Liquid development is used for single-stage development of electrostatic-charge patterns. It can also be used, however, in plural-stage development, for instance, in the sequential development of two or more color-separation images, or in the annotation of a developed image or in the repeated development of images on a reusable photoconductor after transfer of a developed image.

In certain plural-stage liquid development processes, a problem has arisen. The problem is especially significant in processes for the electrophotographic reproduction of multicolor images of graphic-arts quality. These processes involve exposing a photoconductor sequentially through a series of four registered color-separation transparencies with liquid development of each latent image before the next is formed. The problem is that image defects may occur when developing areas of the substrate which are background or untoned areas of a previous stage. The defect appears as a runny or smeared image in the previously untoned areas, a defect not acceptable for producing high-quality images as required in graphic arts.

It has been discovered that the described image defects in plural-stage liquid development are caused by forces or substances in the previously untoned areas which interfere with further development in those areas. Although the exact nature of those forces or substances is not certain, the present invention provides a method which reduces or eliminates the problem.

SUMMARY OF THE INVENTION

The method of the invention comprises forming an electrostatic-charge pattern on an insulating surface of an electrostatic recording element, developing the latent image with a liquid developer composition comprising an insulating carrier liquid, a toner and an ionic charge-control agent, rinsing the developed surface with a polar rinse liquid which is not a solvent for the toner, thereafter forming a second charge pattern on the surface extending into areas of the surface not previously developed with toner, and developing the second charge pattern with a liquid developer.
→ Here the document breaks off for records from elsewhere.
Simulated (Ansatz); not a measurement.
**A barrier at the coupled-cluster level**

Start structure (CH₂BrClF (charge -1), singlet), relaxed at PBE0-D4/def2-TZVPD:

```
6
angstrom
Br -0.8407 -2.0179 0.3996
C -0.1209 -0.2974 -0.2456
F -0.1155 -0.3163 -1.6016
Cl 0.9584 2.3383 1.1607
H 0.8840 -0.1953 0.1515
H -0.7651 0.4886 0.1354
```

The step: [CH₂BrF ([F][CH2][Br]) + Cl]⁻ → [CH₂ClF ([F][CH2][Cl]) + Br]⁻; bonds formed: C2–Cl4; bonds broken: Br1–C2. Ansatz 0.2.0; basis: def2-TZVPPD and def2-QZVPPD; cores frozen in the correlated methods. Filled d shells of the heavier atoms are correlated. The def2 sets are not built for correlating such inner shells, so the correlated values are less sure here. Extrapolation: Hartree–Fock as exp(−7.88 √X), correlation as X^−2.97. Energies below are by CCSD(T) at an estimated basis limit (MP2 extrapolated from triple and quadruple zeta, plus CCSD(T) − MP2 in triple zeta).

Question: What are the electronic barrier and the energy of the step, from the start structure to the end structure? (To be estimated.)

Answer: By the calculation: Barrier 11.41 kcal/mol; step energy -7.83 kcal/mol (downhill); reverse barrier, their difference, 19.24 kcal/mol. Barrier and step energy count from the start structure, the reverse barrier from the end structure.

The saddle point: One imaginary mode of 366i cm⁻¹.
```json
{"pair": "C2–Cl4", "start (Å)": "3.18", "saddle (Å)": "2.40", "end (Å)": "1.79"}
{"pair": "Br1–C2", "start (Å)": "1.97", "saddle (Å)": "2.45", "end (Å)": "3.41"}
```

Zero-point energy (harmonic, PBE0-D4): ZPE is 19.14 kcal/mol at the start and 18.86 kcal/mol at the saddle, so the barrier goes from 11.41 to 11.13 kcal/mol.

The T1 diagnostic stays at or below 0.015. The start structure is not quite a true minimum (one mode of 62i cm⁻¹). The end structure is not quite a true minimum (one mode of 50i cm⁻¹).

In a preferred embodiment especially adapted for use when the charge-control agent of the developer is a polymeric organo-lithium compound, the polar rinse liquid contains as a carrier liquid a volatile paraffinic hydrocarbon and, as a polar component, oleic acid, linoleic acid or a naphthenic acid in a concentration from 0.5 to 3.5 weight percent.

THE DRAWINGS

The invention will be described by reference to the drawings, of which:

FIG. 1 is a diagrammatic sectional view of an electrostatically charged electrophotographic element with which the method of the invention can be used;

FIG. 2 shows imagewise exposure of the element to light;

FIG. 3 shows development of an electrophotographic image on the element;

FIG. 4 shows the developed element after it is recharged for another exposure;

FIG. 5 shows a second exposure of the previously developed element;

FIG. 6 shows development of the second-stage image without removal of counterions;

FIG. 7 shows the element after a first-stage development and after rinsing in accordance with the invention;

FIG. 8 illustrates exposure and

FIG. 9 illustrates development after rinsing the element with a polar liquid in accordance with the invention.

DETAILED DESCRIPTION OF THE INVENTION

The method of the present invention is useful in any electrostatic recording process wherein a charge pattern is formed and developed with a liquid developer on a surface which has previously been developed with a liquid developer. Examples of such electrostatic recording processes include not only electrophotography, but also processes which do not require light exposure such as dielectric recording, electrostatic recording, computer-graphics output recording and the like. In such processes, an electrostatic charge pattern is fomred on an insulating surface of an electrostatic recording element such as a photoconductive element or a nonphotoconductive dielectric element. It is particularly useful, however, in combination with a recently developed electrophotographic method of making graphic-arts color proofs. This new method is described in the copending U.S. patent application of Ng et al, Ser. No. 773,528 filed Sept. 6, 1985. In the latter method, a photoconductor which has a thin transparent dielectric overlayer repeatedly is charged uniformly and then exposed through a series of registered color-separation transparencies. After each charge-exposure cycle, the dielectric layer is developed with a liquid developer and the surface is again uniformly charged and exposed. The sequence is repeated for each of the color transparencies, usually four, using developers of different color, e.g., cyan, magenta, yellow and black, for each cycle.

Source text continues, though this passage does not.